This threatening process is considered to be adversely affecting the Christmas Island Gecko, and it could become eligible to be listed in a category representing a higher degree of endangerment as a result of this process.
Ramphotyphlops exocoeti (Christmas Island Blind Snake): This is a burrowing snake that has a number of adaptations to avoid both biting and spraying ants, and might even prey on the Yellow Crazy Ant colonies. Its subterranean habits would make it difficult for the ants to attack it in large numbers. There is little evidence at present that this species is being affected by Yellow Crazy Ants.
Turtles: Yellow Crazy Ants may also represent a threat to hatchling turtles. Small numbers of Chelonia mydas (Green Turtles) and very occasionally Eretmochelys imbricata (Hawksbill Turtle) nest on sandy beaches of Christmas Island. Both these species are listed a vulnerable. Yellow Crazy Ants are reported to forage on sandy beaches on Christmas Island, in Micronesia, and in the Seychelles (Townes 1946; Feare 1998; unpublished observations). On Christmas Island, there is little information or data on the likely affect of this process on the Green and Hawksbill Turtles.
Conclusion to B: Based on the information available and summarized above, the TSSC considers that the threatening process:

  • has the potential to cause a number of nationally listed threatened species to become eligible for listing in another category representing a higher degree of endangerment. These species are the: Pipistrellus murrayi (Christmas Island Pipistrelle), Crocidura attenuata trichura (Christmas Island Shrew) and Lepidodactylus listeri (Christmas Island Gecko).

Therefore the threatening process is eligible under this criterion.


Conclusion to C: There is considerable data indicating that Yellow Crazy Ant supercolonies have caused major changes in the Christmas Island ecosystem. These changes are likely to represent profound alterations to threatened species habitat, and it is reasonable to conclude that they are most likely adversely affecting threatened species. While the threat abatement activity (outlined below) has been successful in destroying Yellow Crazy Ant supercolonies, it is too early to evaluate how well the ecosystem has recovered and the consequences that Yellow Crazy Ants have had on threatened species. Also, at this stage, threat abatement is aimed at suppressing Yellow Crazy Ant supercolonies, and it may not be possible to completely eradicate Yellow Crazy Ants from Christmas Island.

Therefore, the TSSC considers that:



  • this threatening process adversely affecting two or more species listed under the EPBC Act. These species are: Pipistrellus murrayi (Christmas Island Pipistrelle), the Christmas Island Shrew (Crocidura attenuata trichura), Papasula abbotti (Abbott’s Booby), Fregata andrewsi (Christmas Island Frigatebird), Accipter fasciatus natalis (Christmas Island Goshawk), Ninox natalis (Christmas Island Hawk-Owl) and Lepidodactylus listeri (Christmas Island Gecko).

Therefore the threatening process is eligible under this criterion.
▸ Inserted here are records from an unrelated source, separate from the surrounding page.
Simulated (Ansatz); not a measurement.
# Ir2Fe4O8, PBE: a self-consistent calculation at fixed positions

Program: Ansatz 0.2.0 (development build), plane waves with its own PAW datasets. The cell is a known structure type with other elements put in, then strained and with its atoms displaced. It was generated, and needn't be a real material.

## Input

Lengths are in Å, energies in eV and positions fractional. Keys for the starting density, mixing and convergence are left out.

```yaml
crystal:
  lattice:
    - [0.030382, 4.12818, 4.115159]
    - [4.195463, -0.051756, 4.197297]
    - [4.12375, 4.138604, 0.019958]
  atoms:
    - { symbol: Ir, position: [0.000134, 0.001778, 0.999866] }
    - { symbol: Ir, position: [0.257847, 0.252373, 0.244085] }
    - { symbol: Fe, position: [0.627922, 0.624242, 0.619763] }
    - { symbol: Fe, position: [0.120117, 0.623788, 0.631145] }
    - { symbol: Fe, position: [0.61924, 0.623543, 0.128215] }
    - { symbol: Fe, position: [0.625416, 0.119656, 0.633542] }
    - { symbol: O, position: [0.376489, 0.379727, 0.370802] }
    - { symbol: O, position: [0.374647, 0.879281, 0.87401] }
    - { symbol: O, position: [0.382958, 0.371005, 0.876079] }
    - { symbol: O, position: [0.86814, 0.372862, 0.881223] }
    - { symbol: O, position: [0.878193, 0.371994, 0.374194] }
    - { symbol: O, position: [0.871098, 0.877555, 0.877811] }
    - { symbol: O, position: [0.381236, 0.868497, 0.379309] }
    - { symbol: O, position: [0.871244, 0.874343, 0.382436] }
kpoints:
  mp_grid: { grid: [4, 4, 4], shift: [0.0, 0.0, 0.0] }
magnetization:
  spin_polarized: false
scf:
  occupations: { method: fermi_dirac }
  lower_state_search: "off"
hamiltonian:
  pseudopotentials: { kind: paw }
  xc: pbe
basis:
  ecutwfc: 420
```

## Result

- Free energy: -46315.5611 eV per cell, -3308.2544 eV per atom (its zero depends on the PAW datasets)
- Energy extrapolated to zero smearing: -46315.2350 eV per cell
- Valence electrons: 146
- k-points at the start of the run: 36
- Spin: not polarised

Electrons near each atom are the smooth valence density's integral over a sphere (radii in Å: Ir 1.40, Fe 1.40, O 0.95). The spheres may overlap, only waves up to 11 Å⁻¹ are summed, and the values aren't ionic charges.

CONCLUSION –The abatement actions that are being undertaken to eliminate Yellow Crazy Ant supercolonies have been highly successful. However, the actions are ongoing, and the full eradication of Yellow Crazy Ants on Christmas Island is unlikely at this stage. It has been shown that Yellow Crazy Ants can very rapidly spread through the rainforest of Christmas Island, threatening many species and profoundly altering the functioning of the ecosystem. The threatening process meets s188(4)(a), s188(4)(b) and s188(4)(c) of the EPBC Act. The threatening process could cause a native species or ecological community to become listed as threatened, could cause listed threatened species to become listed in another category representing a high degree of endangerment and adversely affects 2 or more listed threatened species (other than conservation dependent species).
3. Threat Abatement Plan

Current situation and control activity
Christmas Island National Park Management Plan: The Yellow Crazy Ant invasion has been recognized in the Christmas Island National Park Management Plan (2002) as a key threat to biodiversity on Christmas Island. The Management Plan specifically states that a program to research, control, manage and monitor the impacts of the Yellow Crazy Ant will continue as a high priority.
Action Plan for Invasive Ants on Christmas Island: Management and threat abatement of Yellow Crazy Ants on Christmas Island is currently being addressed in the Action Plan for Invasive Ants on Christmas Island (Action Plan) which is overseen by the Christmas Island Yellow Crazy Ant Steering Committee. This committee is made up of representatives from government agencies, including Parks Australia, and experts. This Action Plan has been operational for about four years and the current Action Plan (PANCI 2003) prescribes three years of forward planning. Its primary aim is to eliminate Yellow Crazy Ant supercolonies using fipronil-based baits; island-wide eradication of the species is not a current goal. Control is achieved using a fish-meal bait with the active constituent of fipronil, a broad spectrum, neurotoxic insecticide. Research, monitoring of target and non-target impacts, surveillance, and community awareness and education are also key components of the Plan. The program has progressed from a focus on experimental ground baiting in 2000-2001 to an island-wide aerial baiting campaign in September 2002. Combined, these efforts treated almost 2900 ha (371 ha by foot, 2500 ha by helicopter) of ant-infested forest. Wherever bait was dispersed, knockdown of supercolonies has been immediate and impressive. Overall, baiting resulted in a 98-100% reduction in ant activity within two weeks, with very few identifiable non-target impacts (Green 2002).
This Action Plan and its results to date indicate that the impacts of Yellow Crazy Ants on Christmas Island can feasibly, effectively and efficiently be abated through such an approach.
Threat Abatement Plan (TAP) for Tramp Ants in Australia: The TSSC’s advice for listing the key threatening process: ‘The reduction in the biodiversity of Australian native fauna and flora due to the red imported fire ant, Solenopsis invicta’ recommended:
The development of a threat abatement plan, which provides a national framework to mitigate the potential impact of the group of ants known as tramp ants (including the fire ant), is considered to be a feasible, effective and efficient way to abate the impacts of these species. This TAP should not duplicate activities already underway in Queensland, but focus on actions such as public education, surveillance and monitoring, quarantine and border control, and development of contingency plans in the other States and Territories.
The Yellow Crazy Ant is one of those tramp ants that will form part of this TAP. This TAP will focus on issues of preventing and responding to new invasions rather than detailed actions that abate advanced invasions such as that of the Yellow Crazy Ant on Christmas Island.